Wednesday, August 6, 2008

PS 45-110: ESF in the high school: Integrating scientific research into high school classrooms throughout New York State

Katherina B. Searing, Nicole A. Werner, Anna M. Stewart, Yazmin Rivera, Megan Brady, Virginia B. Collins, Lindsay Cray, Neil Patterson Jr., Jason Townsend, Donald J. Leopold, Richard Beal, Charles Spuches, S. Scott Shannon, Dudley J. Raynal, and Terhi Majanen. SUNY- College of Environmental Science and Forestry


Incorporating scientific research into high schools is a major goal of the outreach program, ESF in the High School (ESFHS).  Through this program a college level course offered at ESF, The Global Environment, is also offered for credit at 24 participating urban, suburban and rural high schools throughout New York State.  The goals of this course are to teach students about the scientific process and to cover a range of environmental issues, including human population growth, sustainability, natural and urban environments and energy.  This ESFHS program is the foundation for our NSF GK-12 project, which enriches student science learning and engagement, and enhances the professional development of teachers, graduate and high school students.  Through this project, nine graduate Fellows are partnered with nine local high school teachers at “home schools” to infuse their research skills and expertise into the Global Environment course.  Fellows bring research into the classroom, by incorporating their own research as examples of the scientific method and by guiding students in developing and completing independent research projects.  In addition to working with their “home schools,” Fellows lead inquiry- and research-based activities called “road shows” at other high schools participating in ESFHS.
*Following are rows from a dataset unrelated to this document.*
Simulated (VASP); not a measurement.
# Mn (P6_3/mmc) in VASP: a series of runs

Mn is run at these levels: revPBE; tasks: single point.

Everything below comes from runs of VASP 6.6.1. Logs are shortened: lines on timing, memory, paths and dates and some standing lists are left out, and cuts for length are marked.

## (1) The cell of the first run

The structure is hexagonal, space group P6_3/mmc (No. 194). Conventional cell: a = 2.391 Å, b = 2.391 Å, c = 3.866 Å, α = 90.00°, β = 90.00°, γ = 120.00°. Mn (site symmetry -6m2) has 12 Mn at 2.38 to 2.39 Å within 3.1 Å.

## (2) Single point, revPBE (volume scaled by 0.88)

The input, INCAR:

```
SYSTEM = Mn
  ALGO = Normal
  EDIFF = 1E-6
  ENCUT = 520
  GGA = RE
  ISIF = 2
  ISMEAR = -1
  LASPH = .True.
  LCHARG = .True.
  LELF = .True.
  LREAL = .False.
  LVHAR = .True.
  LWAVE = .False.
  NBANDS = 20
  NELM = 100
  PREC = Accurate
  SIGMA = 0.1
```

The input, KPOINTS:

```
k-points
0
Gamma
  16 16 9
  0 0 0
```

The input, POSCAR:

During the 2007-2008 school year, graduate Fellows mentored 84 students in the research process at the “home schools.”  Examples of projects conducted this year include: 1) analysis of the ecological footprint of a high school cafeteria and the establishment of an action plan to reduce the footprint; 2) analysis of the amount of deforestation in the developing tropics and correlations with economic indicators of development; and 3) differences in diversity of zooplankton from lakes that differ in their degree of pollution.  This research project culminates at the end of the academic year with a science research symposium, The Environmental Summit, held on ESF’s campus.  At least 50 research projects from participating high schools will be presented by students to peers, teachers, graduate students and faculty.  Through the research process students become familiar with the scientific method by learning how to locate and assess peer-reviewed literature, employ statistical methods and perform field and laboratory techniques.  Over the past school year, Fellows engaged over 240 students at 15 schools through the presentation of more than 50 “road shows.”  Ultimately, the ESFHS and the NSF GK-12 programs aim to produce scientifically literate, well-informed young adults who possess the skills required to meet society’s immediate and future challenges.